Lines and line-drawing

In the prior step, we explored how international human rights standards and higher education principles both protect academic freedom, but in different ways and contexts. We also explored the difference between academic freedom and freedom of expression.

In this step, we will explore the difficulty– and confusion–in trying to determine whether an opinion or expression by an academic is protected by academic freedom, freedom of expression, both, or not protected at all.

Drawing narrow lines around academic freedom

Confusion between an academic’s exercise of the right of freedom of expression versus academic freedom, often leads to attempts to draw clear lines around what is considered “academic” opinion, expression or conduct.

As we discussed earlier in this course, those who hold a “traditional” view of academic freedom may be more inclined to draw narrower lines around academic freedom. They generally seek to limit academic freedom protection to classroom or laboratory teaching and learning, academically oriented research, and publication and expression focused on exclusively academic audiences.

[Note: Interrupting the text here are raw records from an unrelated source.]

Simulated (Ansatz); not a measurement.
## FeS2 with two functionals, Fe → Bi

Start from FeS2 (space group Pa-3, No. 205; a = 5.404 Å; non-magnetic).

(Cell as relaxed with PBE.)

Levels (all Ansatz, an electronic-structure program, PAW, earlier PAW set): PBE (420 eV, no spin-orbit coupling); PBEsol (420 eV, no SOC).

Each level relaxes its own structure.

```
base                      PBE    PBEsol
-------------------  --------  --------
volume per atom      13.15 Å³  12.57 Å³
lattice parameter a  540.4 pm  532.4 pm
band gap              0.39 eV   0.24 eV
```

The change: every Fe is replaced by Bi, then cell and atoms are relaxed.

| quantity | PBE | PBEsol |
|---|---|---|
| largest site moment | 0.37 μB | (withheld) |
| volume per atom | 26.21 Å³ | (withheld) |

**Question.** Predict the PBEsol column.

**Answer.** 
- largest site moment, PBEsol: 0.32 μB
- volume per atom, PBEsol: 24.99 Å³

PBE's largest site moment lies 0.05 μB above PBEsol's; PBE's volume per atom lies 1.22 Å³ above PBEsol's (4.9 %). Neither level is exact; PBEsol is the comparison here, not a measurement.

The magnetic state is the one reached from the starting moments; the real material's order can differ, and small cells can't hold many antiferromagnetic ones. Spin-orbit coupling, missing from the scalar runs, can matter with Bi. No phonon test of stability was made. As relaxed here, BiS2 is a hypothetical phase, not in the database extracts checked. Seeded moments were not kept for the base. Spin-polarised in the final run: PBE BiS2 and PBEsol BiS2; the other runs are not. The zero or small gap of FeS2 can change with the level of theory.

This view tends to treat other forms of expression or conduct by members of the higher education community as “not academic” and therefore outside of the protection of higher education values (but still protected by freedom of expression and other human rights standards).

Attempts to distinguish “academic” from “not academic” under this view tend to focus on the context of the expression (such as academic journal articles versus public blogs, opinion essays, or columns in newspapers), the format (such as data-heavy analysis versus narrative commentary), or the target audience (within the higher education sector versus a wider public).

As we discussed earlier, such attempts at narrow line-drawing face certain challenges compared with a broader, more contemporary view of higher education. These challenges include problems of oversimplification, false security, and social responsibility. Such attempts at narrow line-drawing may also be harmful if they lend legitimacy, however unintentionally, to antagonists of academic freedom who seek to restrict inquiry and expression under the guise of a “traditional” view.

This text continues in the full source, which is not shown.